Our intuition works good for statics - find the cg of a long 2x6, find the cg of a puppy. It works because we have a lot of practice picking things up and carrying them around. The cg, we know from experience, is about in the middle of the object (the 1/2 chord point). From experience on the teetertodder in the playground, we get a feel for how to balance gravity forces about a fulcrum. When it comes to statics, we have gained experience from the time we could walk.

When it comes to flight, or anything involving lift forces, however, we don't have as much experience from childhood. We don't have as much to base our dynamics intuition on. But, many boat modelers have experience with model airplanes. We know or learned that the plane flys best when the cg is set at about the 1/4 chord point of the wing, not at the 1/2 chord point. Setting the fulcrum at the 1/2 way point worked for static situations, but not for dynamic situations involving lift. Sailboats are all about lift, from the sails and from the underwater surfaces. If you just readjust your intuition to think about airplanes when you design a sailboat, then your intuition will work much better :-).
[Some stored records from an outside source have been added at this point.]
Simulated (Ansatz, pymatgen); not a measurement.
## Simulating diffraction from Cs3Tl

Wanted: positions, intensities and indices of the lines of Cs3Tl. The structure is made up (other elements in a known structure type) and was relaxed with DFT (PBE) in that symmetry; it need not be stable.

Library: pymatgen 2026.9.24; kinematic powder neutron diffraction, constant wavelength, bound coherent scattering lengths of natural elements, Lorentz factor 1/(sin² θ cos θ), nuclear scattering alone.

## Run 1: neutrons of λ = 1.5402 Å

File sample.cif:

My Pamir photo. The yards are braced for a beat, the finkeel is placed where it'd be when attached to the hull. Hull length underwater 33", finkeel 10"x12":

I've marked:
The hull center (of the underwater part, not counting the overhang at the stern) labeled "Half underwater Hull". This would be the static balance point of the underwater part of the hull alone.

The "Hull CLR". Notice it is fore of the hull center, in fact it's at the 1/4 chord point (halfway between the bow and the hull center). This would be the dynamic balance point of the underwater part of the hull, that is where the hull would balance while moving and generating lift. The hull generates lift on a beat because, due to leeway, the hull has an angle of attack.

The "Finkeel CLR". Ditto above, at the 1/4chord point of the finkeel. You can see the several sets of holes in the bright aluminum L that I use to attach the finkeel to the hull. Since I tried several keels, I needed different sets of attachment holes. Plus, I was experimenting with the location, trying to find the spot where the ship would both turn upwind and downwind via rudder. The final "best position" for this finkeel puts the center of the finkeel slightly fore of the center of the hull.

The Summation CE, eyeballed, labeled in red. I did not include the jibs or staysails in my eyeball estimate. How to eyeball: first, make it easy on yourself. Ignore the jiggermast, and jibs. Then, since the 3 square sail masts all have the same sail area, you can treat them as one big single sail. Brace the yards for a beat. Measure the distance from the leading edge of the forecourse to the trailing edge of the mizzencourse. 1/4 of that dist aft of the leading edge of the forecourse would be your summation CE for just those 3 masts. For Pamir, that measured just about at the Hull CLR. The addition of sail area aft, ie the jigger, would move the SumCE aft, too. Likewise, addition of jibs forward would move the SumCE forward. You can calculate the final SumCE using sail areas and lever-arms, or just guesstimate it, like I did.

How good is my guess? Well, I know Pamir tacks and wears easily. This shows that the red labeled SumCE must lie very close to the blue SumCLR (which is not shown). The SumCLR will be between the two blue lines. If the hull and finkeel are equally effective lifting bodies, then you can just use the ratio of their areas to figure out where the summation CLR must be. When I do that, I find that, miraculously?, the guesstimate SumCE and the SumCLR do in fact lie very close to one another.

Square riggers are always moving the SumCE around when they change their suit of sails. Removing a sail aft (from the jiggermast) will require removing a sail forward (say a jib) to keep the ship balanced. You'll know you made the right sail choices if you can still tack and wear after the changes.

Likewise, you'll know how to correct the situation if you can't tack and wear afterwards: too many sails aft mean you can't turn downwind to wear because the ship weathervanes more than the rudder can overcome. This also means when you get to the pond for the maiden voyage, if your guess for the finkeel location is wrong, just remove sails to "make it right". If she won't turn downwind, remove sails aft. If she won't turn into the wind, remove sails from the bowsprit (or from the foremast).

Tuning a squarerigger is like tuning a tettertodder. We move weights around (the sails) or we move the fulcrum around (the finkeel). The only real difference is that the fulcrum is never in the center of the ship when the ship is moving.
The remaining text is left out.